Description
Why a Class?
Why would we make a class for our temperature data? As an object-oriented programmer, your answer eventually should be, why not? Just about any time we have data that we want to be able to store, access, and manipulate, the data should be encapsulated into a class. This means that the client program (in our case, main()) never sees or modifies the raw data. Instead, we create an abstraction. The data itself is hidden and we expose methods to access or change the data.
Eventually, we will want to be able to do the following:
Create an object of type TempDataset().
Load temperature data into that object
Name our dataset and ask for its name
Ask for the number of temperature samples in the dataset
Ask for the number of temperature samples within a certain range
Ask for the average temperature for a particular day of the week and hour of the day
Get the minimum, average, and maximum temperature as a tuple
Find out how many objects of TempDataset() have been created
For many of these, we may also want to apply a filter to limit the response to certain sensors.
Because this is an abstraction, much of the implementation details are up to you. You can choose the internal variable names, for example. We do need to agree upon the names of the public methods and the exact responses we expect. Some of these methods we will implement now, others we will implement in upcoming assignments. Every method needs to give some response now, though, so we can test that everything is in order.
The Spec for TempDataset():
Class variables:
Create one class variable to hold the number of TempDataset objects that have been created, This variable should initially be set to zero.
Remember – the following are methods in a class. So, even if I say they take no arguments, they still should have a first parameter self or cls.
Properties
Create a getter and setter for your variable that holds the name of the dataset. Use @property and @name.setter as described in the lectures. The getter will simply return the name. Note: the client should be able to access this using the variable name, as in my_dataset.name = “temps”. The internal variable will need to have a different name.
For the setter, if the name supplied is between 3 and 20 characters inclusive, set the instance name variable to this new name. If the name supplied is too short or too long, raise a ValueError exception.
We are not doing any other checking, but we might consider rejecting the proposed name if it is not a string, or if it contains non-printable characters such as n
Instance Methods
__INIT__()
The __init__() method for our class will not take an argument.
We need to instantiate an instance variable to hold the data, let’s call it _data_set. For now we will set this to None. We also need to instantiate a variable to hold the name of the dataset – a user-friendly header that we will display on our reports. For now we should set this to “Unnamed”.
Finally, __init__() should increment the class variable holding the total number of objects.
__init__() never has a return value.
PROCESS_FILE()
This method takes a single argument filename, the name of the file to be processed. We will implement this later, but for now let’s just have it return False all the time.
GET_SUMMARY_STATISTICS()
This method takes a single argument filter_list. For now, it will return None if the internal dataset is None, otherwise, return a default tuple (0,0,0).

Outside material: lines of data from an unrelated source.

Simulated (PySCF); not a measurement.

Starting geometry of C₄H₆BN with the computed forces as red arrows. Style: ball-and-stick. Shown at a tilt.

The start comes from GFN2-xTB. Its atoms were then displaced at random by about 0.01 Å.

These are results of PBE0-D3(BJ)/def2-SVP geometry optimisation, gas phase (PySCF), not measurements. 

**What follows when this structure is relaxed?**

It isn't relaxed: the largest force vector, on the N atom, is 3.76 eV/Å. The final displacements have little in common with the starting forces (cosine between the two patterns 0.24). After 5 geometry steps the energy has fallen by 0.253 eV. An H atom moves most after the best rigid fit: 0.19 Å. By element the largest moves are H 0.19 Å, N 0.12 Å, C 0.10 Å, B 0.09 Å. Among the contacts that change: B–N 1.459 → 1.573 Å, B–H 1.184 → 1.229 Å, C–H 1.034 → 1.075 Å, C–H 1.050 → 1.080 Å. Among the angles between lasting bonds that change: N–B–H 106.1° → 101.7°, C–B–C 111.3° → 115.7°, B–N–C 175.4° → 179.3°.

GET_AVG_TEMPERATURE_DAY_TIME()
This method takes 3 arguments: filter_list, day, and time. For now, it will return None if the internal dataset is None, otherwise, return 0.
GET_NUM_TEMPS()
This method takes 3 arguments: filter_list, lower_bound, and upper_bound. For now, it will return None if the internal dataset is None, otherwise, return 0.
GET_LOADED_TEMPS()
fThis method takes no arguments. For now, it will return None if the internal dataset is None, otherwise, return 0.
Class Methods
GET_NUM_OBJECTS()
This is a class method – you may want to review what this means before you implement it. This getter simply returns the value in the class variable you created – the total number of objects that have been created of the type TempDataset. Implement this now. Note that we cannot use @property for a class method.
Unit Test Provided
For now, code up your class in a module separate from the rest of your work. We’ll incorporate it into the project in the next assignment.
After you write the code for the class, append this unit test into the same module and run the module. Success running the unit test does not mean your code is perfect, the unit test is just meant to provide an indication that the public face of your class works as requested.
You should submit, in one file, your class (with appropriate docstrings), the appended unit test, and a sample run of the unit test. Again, a successful run of the unit test does not mean your class is perfect – but a failed run means something is definitely wrong.